Cardinal O’Brien attacks Americans for their criticism of Lockerbie bomber’s release

CARDINAL Keith O’Brien has said Americans have no right to question Scotland’s justice system over the release of the Lockerbie bomber Abdelbaset Ali Mohmed Al Megrahi.

Writing in an article for a Sunday newspaper the cardinal said there was a ‘clash of cultures’ between Scotland’s compassion and the American thirst for vengeance.

“In Scotland over many years we have cultivated through our justice system what I hope can be described as a ‘culture of compassion,’” he said. “On the other hand, there still exists in many parts of the US, if not nationally, an attitude towards the concept of justice which can only be described as a ‘culture of vengeance.’”

Response

The cardinal said he was moved to write in response to recent attempts by the Foreign Relations Committee of the US Senate to summon Scotland’s First Minister Alex Salmond, justice secretary Kenny MacAskill and the former UK home secretary Jack Straw to a hearing in Washington.

In Scotland over many years we have cultivated through our justice system what I hope can be described as a ‘culture of compassion. On the other hand, there still exists in many parts of the US, if not nationally, an attitude towards the concept of justice which can only be described as a ‘culture of vengeance.’

His Eminence said that like First Minister Alex Salmond, he believed Scottish ministers are only ‘accountable to the Scottish Parliament and ultimately the Scottish people alone.’

Though the cardinal stressed that the murder of 270 people on board Pan Am flight 103 and in the town of Lockerbie on December 21, 1988 was an act of unbelievable ‘horror and gratuitous barbarity,’ vengeance was not the answer.
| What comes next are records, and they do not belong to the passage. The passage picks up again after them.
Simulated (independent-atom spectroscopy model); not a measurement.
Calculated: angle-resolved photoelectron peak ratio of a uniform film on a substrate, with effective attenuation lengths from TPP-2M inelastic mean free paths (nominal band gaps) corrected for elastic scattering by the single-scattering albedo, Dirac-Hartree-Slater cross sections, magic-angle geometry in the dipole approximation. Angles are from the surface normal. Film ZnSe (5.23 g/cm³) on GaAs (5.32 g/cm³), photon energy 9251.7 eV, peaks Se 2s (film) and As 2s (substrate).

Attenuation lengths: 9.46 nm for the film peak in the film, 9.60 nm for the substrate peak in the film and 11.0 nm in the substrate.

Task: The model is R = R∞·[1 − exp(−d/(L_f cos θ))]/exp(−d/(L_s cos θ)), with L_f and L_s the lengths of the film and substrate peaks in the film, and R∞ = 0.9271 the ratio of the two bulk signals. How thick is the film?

“It is in the midst of such inhuman barbarism, however, that we must act to affirm our own humanity. It is in these moments of grief and despair that we must show the world that the standards of the murderer and his disdain for human life are not our standards,” he said. “They may plunge to the depths of human conduct but we will not follow them.”

Capital punishment

Cardinal O’Brien also said that he believed the frequency with which the US employed capital punishment made it difficult for that country to judge Scotland.

“Since 1976, 1221 people have been executed in the US,” he said. “Its execution rate is only outdone by Saudi Arabia, Iraq, Iran and China. These are not countries known for placing human rights on a pedestal.

“It is certainly invidious company for the world’s leading democracy to find itself in. Perhaps the consciences of some Americans, especially members of the US Senate, should be stirred by the ways in which ‘justice’ is administered in so many of their own states. Perhaps it is time for them to ‘cast out the beam from their own eye before seeking the mote in their brothers.’

“Perhaps they should direct their gaze inwards, rather than scrutinising the workings of the Scottish justice system.”

Ultimate justice, declared the cardinal, could only be delivered by God.

“I believe that only God can forgive and show ultimate compassion to those who commit terrible crimes and I would rather live in a country where justice is tempered by mercy than exist in one where vengeance and retribution are the norm,” he said.